Monday, January 4, 2010

napping

Frances is sometimes giving up her naps, but not always. I talked before on the blog about how we were napping together, but then a few weeks ago she stopped wanting to nap as I lay there beside her with my eyes shut. She wanted to poke at my closed eyes, or move my hair from one side of my face to the other, or grapple with the cat at the foot of the bed, or make her babies talk, or wiggle and squirm and generally make my napping difficult (it is all about my napping, not hers, after all). I got very annoyed. We had a bit of an emotional tussle and I finally told her that if she couldn't be still and quiet she had to go to her room and lie on her bed. She didn't want to lie on her bed, because it turns out she didn't want to nap. I don't know why it took me several times of this before I realized she was not going to and that this was okay. What I needed from her was not a nap but just some quiet time, for her to settle down and rest a bit, and for me to get a few minutes of horizontal eyes closed.
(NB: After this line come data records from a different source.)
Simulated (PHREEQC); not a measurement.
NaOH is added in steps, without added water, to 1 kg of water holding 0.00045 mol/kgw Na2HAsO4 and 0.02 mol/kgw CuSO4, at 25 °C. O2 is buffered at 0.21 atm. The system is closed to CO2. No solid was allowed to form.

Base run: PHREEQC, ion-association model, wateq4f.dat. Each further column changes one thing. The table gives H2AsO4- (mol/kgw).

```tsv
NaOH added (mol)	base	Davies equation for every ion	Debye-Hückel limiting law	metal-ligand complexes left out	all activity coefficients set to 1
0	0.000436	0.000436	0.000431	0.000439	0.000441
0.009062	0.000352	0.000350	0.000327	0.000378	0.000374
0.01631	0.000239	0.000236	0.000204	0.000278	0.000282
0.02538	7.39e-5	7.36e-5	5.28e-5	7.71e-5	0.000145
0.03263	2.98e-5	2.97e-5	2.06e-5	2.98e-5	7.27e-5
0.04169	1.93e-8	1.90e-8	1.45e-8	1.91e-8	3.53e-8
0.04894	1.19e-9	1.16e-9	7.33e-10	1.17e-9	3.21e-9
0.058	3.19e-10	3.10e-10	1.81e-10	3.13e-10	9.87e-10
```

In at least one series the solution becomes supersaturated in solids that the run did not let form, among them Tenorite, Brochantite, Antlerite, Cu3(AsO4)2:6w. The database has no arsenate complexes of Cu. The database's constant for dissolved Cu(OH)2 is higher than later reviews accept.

So now I do what a zillion moms all over the earth do--I have her play quietly in her room for Quiet Time. I don't know why this seemed so radical a solution to me. I've set up a lego doll house on a small table and against one wall of the room she's organized a virtual doll dorm, all the babies lined up in their beds. She's got her lacing cards in there and some magnetic paper doll style things made of wood instead of paper and she can play with whatever she likes as long as she stays in her room. Some days she plays the whole time and doesn't sleep. Other days she plays a while and then climbs up on her bed and takes a long nap. Yesterday when I went to peek I found her asleep inside her laundry hamper turned over on its side on the floor, only her feet sticking out.

The other issue has been bedtime. Oh my goodness does she delay and delay, offering deals and pleading and sometimes refusing outright. When she does get in bed finally, we can expect to see her downstairs several times after. I count on time after bed to be able to straighten up the house and do the dishes and hang out with Mitch and clear my brain with knitting and bad tv while he works. Mitch asked his sister-in-law (who often has brilliant but simple solutions to our kid problems) what we should do about Frances' not wanting to go to sleep and she said, "let her stay up later. Or get her up earlier." Well.

Oh the logic that defies me. At first her solution seemed comical in its obviousness, and I thought it didn't help at all. But when I thought about it, it seemed clear this is all connected to her nap. I don't know why it hadn't occurred to me before. She'd already been telling me she didn't want to nap any more.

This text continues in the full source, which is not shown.